PJM PC/TEAC Briefs: July 13, 2017
Planning Committee
The PJM Planning Committee approved revisions to the rules for the Regional Transmission Expansion Plan, agreeing to extend the cycle to 18 months.

PJM Maintaining Separate Load Peaks in Model

VALLEY FORGE, Pa. — The Planning Committee last week approved PJM’s recommendation to use 10-year historical data from 2003 to 2012 and to change the “world” peak week in its 2017 reserve requirement study.

transmission expansion advisory committee pjm
Rocha-Garrido | © RTO Insider

PJM’s Patricio Rocha-Garrido told stakeholders the RTO decided to separate its peak load from that of the “rest of world” because of software limitations. Coincident peak distributions from the PJM load forecast cannot be used directly in its PRISM (probabilistic reliability index study model) software, which handles model uncertainty by week rather than day-by-day.

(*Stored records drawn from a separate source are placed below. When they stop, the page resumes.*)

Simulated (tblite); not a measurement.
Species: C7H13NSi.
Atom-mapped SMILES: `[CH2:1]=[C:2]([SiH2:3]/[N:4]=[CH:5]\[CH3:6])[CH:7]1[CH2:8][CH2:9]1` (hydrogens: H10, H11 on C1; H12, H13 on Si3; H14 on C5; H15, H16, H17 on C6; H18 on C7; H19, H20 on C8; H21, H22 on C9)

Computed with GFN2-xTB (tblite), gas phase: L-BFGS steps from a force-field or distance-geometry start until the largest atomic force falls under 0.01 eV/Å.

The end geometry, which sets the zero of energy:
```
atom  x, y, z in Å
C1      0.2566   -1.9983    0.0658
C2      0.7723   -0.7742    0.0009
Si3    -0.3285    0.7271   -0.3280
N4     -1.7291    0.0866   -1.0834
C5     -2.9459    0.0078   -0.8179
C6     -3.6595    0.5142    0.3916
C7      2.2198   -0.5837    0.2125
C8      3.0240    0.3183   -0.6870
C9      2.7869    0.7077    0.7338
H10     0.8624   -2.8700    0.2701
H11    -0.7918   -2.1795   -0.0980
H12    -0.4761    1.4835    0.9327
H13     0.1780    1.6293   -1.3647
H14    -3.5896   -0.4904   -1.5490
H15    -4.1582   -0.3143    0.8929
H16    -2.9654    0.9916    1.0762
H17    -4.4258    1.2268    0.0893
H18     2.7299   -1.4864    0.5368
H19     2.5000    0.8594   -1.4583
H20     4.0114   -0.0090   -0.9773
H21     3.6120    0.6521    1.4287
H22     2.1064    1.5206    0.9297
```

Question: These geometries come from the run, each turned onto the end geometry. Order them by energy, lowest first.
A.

“The world” comprises of neighbors MISO, New York, the Tennessee Valley Authority and SERC Reliability’s VACAR region in Virginia and the Carolinas — areas from which the RTO would seek to import generation if it runs short.

(See “ISO-NE out of this ‘World,’ According to PJM Reserve Requirement Study,” PJM Planning Committee/TEAC Briefs.)

“When we have PJM and ‘the world’ peaking on the same week, effectively we’re having PJM and ‘the world’ peaking on the same day,” Rocha-Garrido said.

However, over the past 18 years, PJM and “the world” have peaked simultaneously eight times, while they have not peaked together 10 times.

In response, PJM moved the world peak to Week 11 in the summer and retained its peak on Week 10 to match the “historical diversity” in peaks.

Rocha-Garrido said the 2003-2012 load model, which was also used in last year’s study, was “a close second place” to the top-ranked 2004-2012 time period but had the advantage of an extra year of data.

“We do not see evidence to change that this year,” he said.

The recommendation was endorsed by acclamation, with no objections or abstentions.

RTEP Cycle Revisions Approved

The committee approved revisions to the rules for the Regional Transmission Expansion Plan, agreeing to extend the cycle from one year to 18 months.

PJM’s Amanda Long said the planning cycle will begin in September and run through February of the following calendar year. A new cycle will begin every September, overlapping the previous cycle. (See PJM Making Cost Consciousness a Focus for RTEP Redesign.)

| PJM

The committee also approved Operating Agreement changes to extend the 30-day competitive proposal window for short-term projects to 60 days beginning about June annually. The long-term proposal window will remain at 120 days.

The proposal was endorsed by acclamation, with no objections or abstentions.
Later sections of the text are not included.